OTTAWA (Reuters) - Canadian manufacturing sales unexpectedly fell by 0.8 percent in October from September on widespread weakness, indicating fourth-quarter growth could be sluggish, Statistics Canada data showed on Thursday.
Analysts polled by Reuters had expected sales to increase by 0.4 percent from September. The decline was the biggest since the 0.9 percent retreat in March 2016.
Canada’s economy grew by 3.5 percent on an annualized basis in the third quarter after shrinking in the second quarter following a major wildfire in oil-producing Alberta. Economists expect fourth-quarter growth to be more modest.
“Today’s data are a clear negative for the October GDP outlook, supporting our view for a meaningful slowdown in fourth-quarter growth from the third quarter’s firm pace,” said Nick Exarhos of CIBC Economics.
The Bank of Canada, which last year cut interest rates twice to help counter the shock caused by low oil prices, pointed to a “significant” amount of slack in the Canadian economy as it held rates steady last week.
Governor Stephen Poloz is scheduled to hold a news conference at 11:15 a.m. (1615 GMT) on Thursday to discuss the bank’s latest financial system review.
In October, the central bank cut its forecast for annualized fourth-quarter growth to 1.5 percent from 2.8 percent.
“This should help remind markets of the challenging outlook for the Canadian economy,” said TD Securities strategist Robert Both in a note to clients.

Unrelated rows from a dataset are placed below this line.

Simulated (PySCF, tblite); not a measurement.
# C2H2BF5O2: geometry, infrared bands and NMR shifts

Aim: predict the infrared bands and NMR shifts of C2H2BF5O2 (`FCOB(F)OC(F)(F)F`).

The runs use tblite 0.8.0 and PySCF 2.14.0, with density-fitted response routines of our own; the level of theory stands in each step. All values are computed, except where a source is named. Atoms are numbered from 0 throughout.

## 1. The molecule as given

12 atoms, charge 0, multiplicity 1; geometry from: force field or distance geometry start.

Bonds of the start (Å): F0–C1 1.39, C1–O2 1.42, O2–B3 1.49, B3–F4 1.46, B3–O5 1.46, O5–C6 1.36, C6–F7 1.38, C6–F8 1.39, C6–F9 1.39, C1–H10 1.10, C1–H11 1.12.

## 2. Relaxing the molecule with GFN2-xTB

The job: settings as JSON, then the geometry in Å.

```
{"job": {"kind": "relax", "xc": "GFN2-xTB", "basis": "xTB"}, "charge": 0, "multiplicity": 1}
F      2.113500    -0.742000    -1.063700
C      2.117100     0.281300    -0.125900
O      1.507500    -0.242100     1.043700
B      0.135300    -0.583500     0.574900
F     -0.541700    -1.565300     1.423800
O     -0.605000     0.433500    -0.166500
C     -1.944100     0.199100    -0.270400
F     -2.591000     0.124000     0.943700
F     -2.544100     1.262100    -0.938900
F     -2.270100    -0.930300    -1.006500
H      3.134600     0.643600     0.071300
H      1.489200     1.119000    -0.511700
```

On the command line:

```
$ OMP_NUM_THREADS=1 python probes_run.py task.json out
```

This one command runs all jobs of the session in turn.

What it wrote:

Sales fell in 15 of the 21 industries, representing 61 percent of the manufacturing sector. The volume of goods sold, a measure which strips out the effect of price changes and is closely watched by economists, plunged by 1.7 percent.
Primary metal sales sank by 2.4 percent while petroleum and coal products posted a 1.7 decline on lower volumes of product sold.